New spin on fitness
SHE'S a Kiwi ex-pat who has made a name for herself in the land of stars and stripes, and now Anna-Rita Sloss is hoping her Hot Hula fitness craze takes hold in Australia.
Ms Sloss visited family in Ipswich this week during a brief stay in which she conducted master classes for her latest batch of trainers, as her plans to spread the health benefits of Hot Hula expanded to yet another continent.
She created Hot Hula in 2009 by combining elements of Pacific Islander dancing and funky reggae inspired fitness training, as a kind of Pacific solution to the Zumba craze that has recently taken over the world.
The result is a relaxed, fun, 60-minute fitness workout - backed up by traditional Tahitian drum beats - that is designed to enhance core strength.
"I was never a gym person myself," Ms Sloss said.
"When I moved to the US in 1991 I played netball, but I gained a lot of weight - I ended up about 210 pounds (95kg).
"I was lucky enough to be mentored by people in the fitness industry and from there I started conducting my own fitness classes."

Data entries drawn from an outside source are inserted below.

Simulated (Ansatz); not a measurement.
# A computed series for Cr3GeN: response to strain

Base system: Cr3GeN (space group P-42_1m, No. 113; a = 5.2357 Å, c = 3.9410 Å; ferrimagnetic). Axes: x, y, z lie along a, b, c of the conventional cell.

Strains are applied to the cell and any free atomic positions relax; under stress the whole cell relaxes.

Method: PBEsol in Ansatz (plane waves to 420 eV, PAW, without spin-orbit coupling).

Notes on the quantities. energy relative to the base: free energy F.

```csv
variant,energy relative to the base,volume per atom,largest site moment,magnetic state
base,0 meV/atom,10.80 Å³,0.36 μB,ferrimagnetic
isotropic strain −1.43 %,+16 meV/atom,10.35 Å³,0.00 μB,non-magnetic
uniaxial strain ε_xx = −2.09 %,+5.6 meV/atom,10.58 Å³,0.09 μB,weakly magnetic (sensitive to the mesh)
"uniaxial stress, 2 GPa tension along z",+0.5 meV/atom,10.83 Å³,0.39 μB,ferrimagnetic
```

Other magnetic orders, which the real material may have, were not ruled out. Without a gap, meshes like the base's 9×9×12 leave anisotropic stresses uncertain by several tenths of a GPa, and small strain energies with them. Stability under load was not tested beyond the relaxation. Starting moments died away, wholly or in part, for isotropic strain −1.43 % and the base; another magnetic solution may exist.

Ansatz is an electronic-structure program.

It wasn't until three years ago that Ms Sloss was asked to personalise her own class.
She took it as an opportunity to draw inspiration from her Samoan heritage.
"This is the first Polynesian workout," she said.
"Hot Hula fitness is all about the core - you're not allowed to move your shoulders at all. It's about isolating those muscles.
"I am very passionate about my goal, which is to put Polynesia on the map. There aren't many well-known female Polynesians."
The plan seems to be working well so far, with the majority of the middle-class white population in Ms Sloss' home town of Orange County, California, taking to Hot Hula like ducks to water.
It's not just California either.
Hot Hula has spread across 19 other US states.
On top of this, Ms Sloss has already made three instructional DVDs, and thanks to her jet-setting ways, the new fitness technique has already infiltrated Italy, Switzerland and the Philippines, with more than 100 Hot Hula trainers ready to teach the program in those countries.
After Australia, England is next on the tour schedule.